Introduction and background:

This is the first article in a series of articles aimed at discussing Windows Mobile Application Penetration Testing. Let us begin with knowing some details about Windows Phone 8.1 and Windows 10 Mobile.

Windows Phone 8.1:

Windows Phone 8.1 is the third generation of Microsoft’s Windows Phone mobile operating system, succeeding Windows Phone 8. All Windows Phones running Windows Phone 8 can be upgraded to Windows Phone 8.1, with release dependent on carrier rollout dates.

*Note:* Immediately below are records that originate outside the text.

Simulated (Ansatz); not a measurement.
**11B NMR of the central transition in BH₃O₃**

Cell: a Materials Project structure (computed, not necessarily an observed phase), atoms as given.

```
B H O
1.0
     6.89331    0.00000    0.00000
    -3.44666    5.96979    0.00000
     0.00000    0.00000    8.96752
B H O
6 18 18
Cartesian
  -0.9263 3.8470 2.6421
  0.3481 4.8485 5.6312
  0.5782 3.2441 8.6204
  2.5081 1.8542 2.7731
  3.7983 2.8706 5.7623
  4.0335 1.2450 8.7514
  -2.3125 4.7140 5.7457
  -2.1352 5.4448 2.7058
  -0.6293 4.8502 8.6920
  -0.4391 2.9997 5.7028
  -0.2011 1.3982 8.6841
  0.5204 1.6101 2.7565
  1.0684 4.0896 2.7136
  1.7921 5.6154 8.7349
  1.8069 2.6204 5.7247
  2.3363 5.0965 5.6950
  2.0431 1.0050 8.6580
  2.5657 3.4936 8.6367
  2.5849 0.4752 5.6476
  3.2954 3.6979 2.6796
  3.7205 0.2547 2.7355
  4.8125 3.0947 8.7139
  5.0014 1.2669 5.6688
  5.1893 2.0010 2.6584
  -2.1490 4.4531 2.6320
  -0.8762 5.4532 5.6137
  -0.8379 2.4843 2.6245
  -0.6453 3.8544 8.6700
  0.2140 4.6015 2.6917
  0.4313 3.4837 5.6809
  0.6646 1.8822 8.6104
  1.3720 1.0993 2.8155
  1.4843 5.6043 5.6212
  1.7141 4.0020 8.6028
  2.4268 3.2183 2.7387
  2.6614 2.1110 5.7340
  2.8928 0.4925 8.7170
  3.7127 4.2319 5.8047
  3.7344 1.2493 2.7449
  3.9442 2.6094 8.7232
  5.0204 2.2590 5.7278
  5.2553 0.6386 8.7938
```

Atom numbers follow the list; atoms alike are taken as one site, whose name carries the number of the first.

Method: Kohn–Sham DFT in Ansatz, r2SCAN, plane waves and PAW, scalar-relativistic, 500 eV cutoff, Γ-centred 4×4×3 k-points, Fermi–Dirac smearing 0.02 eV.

Windows Phone 8.1 is also the last version that uses the Windows Phone brand name as it was succeeded by Windows 10 Mobile. Some Windows Phone 8.1 devices are capable of being upgraded to Windows 10 Mobile.

Windows 10 Mobile:

Windows 10 Mobile is a mobile operating system developed by Microsoft. It is an iteration of the Windows Phone product line and a successor to Windows Phone 8.1 and is an edition of Windows 10, Microsoft’s operating system for personal computers, as part of Microsoft’s plans to unify Windows’ application platform across multiple device classes.

Windows 10 Mobile aims to provide greater consistency with its counterpart for personal computers, including more extensive synchronization of content, a new universal application platform that allows one app to run on multiple Windows 10 devices such as PCs, mobile devices, and Xbox, as well as the capability, on supported hardware, to connect devices to an external display and use a “PC-like” interface with mouse and keyboard input support. Microsoft has built tools for developers easily to port some iOS apps with minimal modifications. Windows Phone 8.1 smartphones are eligible for an upgrade to Windows 10 Mobile, under manufacturer and carrier support.

Windows 10 Mobile is designed for use on smartphones and phablets, running on ARM as well as IA-32 processor architectures.

Please note that the above details are taken from Wikipedia and references are provided at the end of the article.

Windows Phone Application Penetration Testing:

Windows Mobile Application Penetration testing is a less discussed subject on the Internet compared to Android and iOS application penetration testing.

The following table shows the Smart Phone sales to end users by Operating System.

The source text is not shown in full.